- 1 Minute to read
Formatting Rules
- 1 Minute to read
User data is uploaded by sending a multipart/form-data POST request very similar to the way Taxonomy is uploaded:
Form “metadata”, with Content-Type “application/json”, is the JSON formatted metadata discussed in the previous section on Metadata.
Form “data”, with Content-Type “application/octet-stream”, is the bz2 compressed stream of a set of rows separated by new line characters. Representation format of rows vary by the API being called.
All user/audience bz2 compressed data should be limited to 5GB. If compressed user/audience file is larger than 5GB, please consider splitting them into smaller files smaller than 5GB.
Sections on /audience, /audience/segment, /audience/attribute and /audience/opt-out APIs describe their way of representing a unit of data, which may either be a JSON object or simple text. Irrespective of the representation format, DataX requires that each unit of data be collapsed as a single line of input in the payload, prior to compression. This enables parallel distributed processing of data within DataX.
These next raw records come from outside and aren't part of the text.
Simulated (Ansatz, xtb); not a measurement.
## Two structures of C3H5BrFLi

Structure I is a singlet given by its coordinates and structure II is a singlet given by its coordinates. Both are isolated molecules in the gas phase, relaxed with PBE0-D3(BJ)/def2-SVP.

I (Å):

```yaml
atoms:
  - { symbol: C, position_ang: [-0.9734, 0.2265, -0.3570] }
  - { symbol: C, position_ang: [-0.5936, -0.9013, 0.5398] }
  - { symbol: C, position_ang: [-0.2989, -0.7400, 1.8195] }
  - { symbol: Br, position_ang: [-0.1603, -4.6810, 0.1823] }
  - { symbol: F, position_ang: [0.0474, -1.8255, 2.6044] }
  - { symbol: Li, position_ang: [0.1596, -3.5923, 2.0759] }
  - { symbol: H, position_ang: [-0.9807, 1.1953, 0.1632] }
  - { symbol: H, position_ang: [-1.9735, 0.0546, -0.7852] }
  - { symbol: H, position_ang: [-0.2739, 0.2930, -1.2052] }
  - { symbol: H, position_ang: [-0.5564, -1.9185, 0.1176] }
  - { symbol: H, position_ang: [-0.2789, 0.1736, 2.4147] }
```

For example, if the following JSON object represents attributes of a user: (please ignore actual JSON format. Representation format for a unit of data is discussed in detail in the next sub-sections.)
{
"urn" : "user-1",
"att" : [
{
"id" : "YaScore",
"val" : 28
},
{
"id" : "Age",
"val" : 32
}
]
}
Each unit of data must be represented as a single line of input in the final payload. An attribute upload with YaScore and Age values for three users must look like the following prior to compression:
{"urn":"user-1",
"att":[{"id":"YaScore","val":56},
{"id":"Age","val":32}]}
{"urn":"user-2",
"att":[{"id":"YaScore","val":34},
{"id":"Age","val":44}]}
{"urn":"user-3",
"att":[{"id":"YaScore","val":78},
{"id":"Age","val":21}]}